While we knew from our previous visit that Lou has good wine to offer, we were really surprised this time at the quality of the food they have to offer as well. We were pretty hungry when we arrived, so we decided to make a full meal from the choices on the menu. The menu isn’t really built for this, per se, since they tend to have options mainly limited to appetizers and salads, and they only offer two main courses per evening, but we figured what the hell. Unfortunately, J is not a fan of the pig candy, so my appeal for the good stuff fell on deaf ears. All was not lost, however, because we the first thing we ordered was a burrata salad with prosciutto, candied kumquats and arugula that was excellent – a great combination of salty cheese and meat, piquant and sweet kumquat, and a nicely tart vinaigrette with a bit of citrus. Man, who doesn’t love burrata? What an odd thing to be a Los Angeles specialty, but it’s on the menu of every Italian restaurant in this city, it seems. Anyway, I’m not complaining.

We followed that up with a deconstructed bistro salad, a compartmentalized dish holding chambers of marinated cauliflower, roasted beets, cheese and walnuts. And it was pretty good, too – J was particularly enamored of it.
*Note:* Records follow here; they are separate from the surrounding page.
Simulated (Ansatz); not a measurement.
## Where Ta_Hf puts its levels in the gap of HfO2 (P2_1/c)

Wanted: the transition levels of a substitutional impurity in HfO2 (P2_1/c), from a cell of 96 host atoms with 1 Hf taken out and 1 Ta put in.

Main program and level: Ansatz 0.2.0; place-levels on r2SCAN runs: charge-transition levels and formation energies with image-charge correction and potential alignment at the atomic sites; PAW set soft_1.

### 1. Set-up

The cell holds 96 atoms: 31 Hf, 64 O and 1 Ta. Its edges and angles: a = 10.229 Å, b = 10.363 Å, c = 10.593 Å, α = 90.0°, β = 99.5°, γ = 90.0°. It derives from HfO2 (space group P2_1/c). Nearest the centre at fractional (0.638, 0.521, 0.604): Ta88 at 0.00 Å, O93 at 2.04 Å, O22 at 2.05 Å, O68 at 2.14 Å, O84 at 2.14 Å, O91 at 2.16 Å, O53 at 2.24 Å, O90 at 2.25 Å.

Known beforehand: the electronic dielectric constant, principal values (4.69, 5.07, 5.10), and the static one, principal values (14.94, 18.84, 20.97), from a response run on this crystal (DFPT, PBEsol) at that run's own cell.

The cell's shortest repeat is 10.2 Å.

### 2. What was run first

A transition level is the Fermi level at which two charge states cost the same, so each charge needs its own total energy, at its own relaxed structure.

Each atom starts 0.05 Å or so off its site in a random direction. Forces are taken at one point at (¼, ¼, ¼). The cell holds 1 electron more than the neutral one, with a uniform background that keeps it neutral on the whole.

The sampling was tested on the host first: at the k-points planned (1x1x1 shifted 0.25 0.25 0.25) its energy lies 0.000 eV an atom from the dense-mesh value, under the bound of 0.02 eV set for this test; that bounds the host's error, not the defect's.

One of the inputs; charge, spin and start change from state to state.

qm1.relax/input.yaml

The final dish was hanger steak with frites, and I was eager to try it because I’ve never had hanger steak before, despite how much I’d read about it and how amazing it was. Verdict? It was pretty damn good – a very flavorful cut of meat. We had ordered it medium rare, and the grill man had left just on the rare side of medium rare, but that was probably better to show off the meat. And the steak frites were very nice as well – crispy on the outside and fluffy inside, with some kind of nutmeg/cayenne spice coating on the exterior. I was really pleased with how well the food turned out here. While I think the preferred method is to sample small things off the menu to match the wine, you could very easily construct a nice dinner for two here on a regular basis. Good deal.

plate.JPG

The wine we tried that night was generally a success as well. I opted for a flight of reds from the corvina grape in the Veneto region of Italy. The most famous version of the corvina grape is Amarone, the heavyweight wine of northeastern Italy, but it’s also made into other wines, like the Quinciarelli’s “affordable” option, Primofiore, and it’s also used in IGT blends with various grapes. The first wine was the Venturini Amarone (there were no vintages listed on the menu, so no years for these wines), which was just the kind of wine I’ve come to expect from Amarone – that powerful combination of bitter and sweet fruit that comes from the air-drying of the grapes. I’ve loved Amarone on the few occasions I’ve been lucky enough to try it, and it was great to be able to get a glass of it and not pay an arm and a leg – which a bottle of the stuff will usually cost you. The second wine, also an Amarone, was from a maker called Beretta, and while it was pleasant enough, it didn’t have quite the supple weight of good Amarone. Maybe it just suffered in comparison to the Venturini, but it didn’t seem like it was quite all there. The last wine in the flight was a “Super Veneto” blend (named after the “Super Tuscan” IGT blends of non-DOCG grapes from Tuscany), the Giuseppe Lonardi Privilegia Veneto IGT. This was a blend of corvina and cabernet franc, and it was definitely my favorite wine of the evening. The cab franc’s herbal notes and cool fruit cut a beam right through the heaviness of the Amarone, but the Amarone’s core of fruit still held the day. It made for a terrific combination. Eric Asimov hypothesizes in his blog “The Pour” above that Primofiore contains some cab franc – is this an oft-seen blend? In any case, I was a fan.

amarone.JPG

Other wines we tried that night included the Blanquette de Limoux “Brut” Rosier NV (pleasant), Clos des Brusquieres Chateauneuf-du-Pape (a little thin, basically unremarkable), and a Ruston Family Merlot (a very nice, meaty wine with good balance and a long finish – the clear winner of the other three). The total bill, for all food and drink, came out to less than $80, which is pretty good for all that we ended up getting. The staff was kind and accommodating, too. In short, Lou is a great little place, and I don’t think it will be too much time before we find ourselves back there.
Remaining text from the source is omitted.